On 06/12/2012 12:06, Jonas Maebe wrote:
That's because cardinal-cardinal results in an int64, because of a.o.
http://bugs.freepascal.org/view.php?id=8321
So actually the message is just downgraded from Warning to Hint.
Yes, that's by design. The compiler has no special knowledge about the
ptrint or ptruint types. It is almost impossible to fix all hints for
non-trivial programs, and they only exist to help find possibly
suspicious locations in code (and typecasting an integer into a
pointer is such an expression). You can always disable a particular
hint with -vqXXX if you are not interested in it.
I have no issue with the hint. I understand Ptr(u)Int are no different
from all other int types. Just aliases.
I now see that I get the warning, if the type-to-be-casted is 64 bit and
I am on a 32bit system.
program Project1;
{$mode objfpc}{$H+}
var
p: Pointer;
a: int64; //qword;
begin
p := Pointer(a);
end.
project1.lpr(7,8) Warning: Conversion between ordinals and pointers is
not portable
Yet what I do not understand, is why I get that message as warning (as
opposed to a hint). If I understand it right (I have not tested, maybe
it gives a warning on 64 bit target too, if so ignore the rest), and I
compile for a 64bit target, then it downgrades to a hint again?

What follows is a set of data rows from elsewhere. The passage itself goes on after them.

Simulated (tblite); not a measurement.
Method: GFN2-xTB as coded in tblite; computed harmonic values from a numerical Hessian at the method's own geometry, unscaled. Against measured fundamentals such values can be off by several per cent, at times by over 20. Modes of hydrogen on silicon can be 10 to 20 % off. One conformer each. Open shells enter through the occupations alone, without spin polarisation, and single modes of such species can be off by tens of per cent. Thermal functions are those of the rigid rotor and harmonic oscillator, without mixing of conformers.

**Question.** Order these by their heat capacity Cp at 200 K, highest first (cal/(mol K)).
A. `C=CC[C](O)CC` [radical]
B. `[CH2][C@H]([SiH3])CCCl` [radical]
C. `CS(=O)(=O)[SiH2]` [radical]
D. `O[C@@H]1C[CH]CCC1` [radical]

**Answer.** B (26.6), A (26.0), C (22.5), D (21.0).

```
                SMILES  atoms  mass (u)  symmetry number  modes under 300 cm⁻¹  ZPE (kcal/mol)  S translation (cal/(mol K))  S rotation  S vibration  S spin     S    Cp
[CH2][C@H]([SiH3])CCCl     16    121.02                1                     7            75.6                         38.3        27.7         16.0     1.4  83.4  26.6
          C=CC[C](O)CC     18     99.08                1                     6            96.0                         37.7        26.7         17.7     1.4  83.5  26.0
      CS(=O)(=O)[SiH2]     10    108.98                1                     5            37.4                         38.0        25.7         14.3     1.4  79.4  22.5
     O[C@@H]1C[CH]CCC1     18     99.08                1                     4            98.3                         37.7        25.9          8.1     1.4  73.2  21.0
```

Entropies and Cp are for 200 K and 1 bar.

The only difference is, that in the above example, if compiled for a 32
bit system, I already may have broken code. But then what it actually
means is that I should get warning about a truncating the value.
b := byte(a);
Gives no warning at all.
It also truncates the warning. What is then special about potentially
truncating a value by using pointer(a)? If "pointer(a)" is worth a
warning (instead of a hint, why isn't byte(a)?
---
Not saying it needs to change. But trying to figure out the reason behind.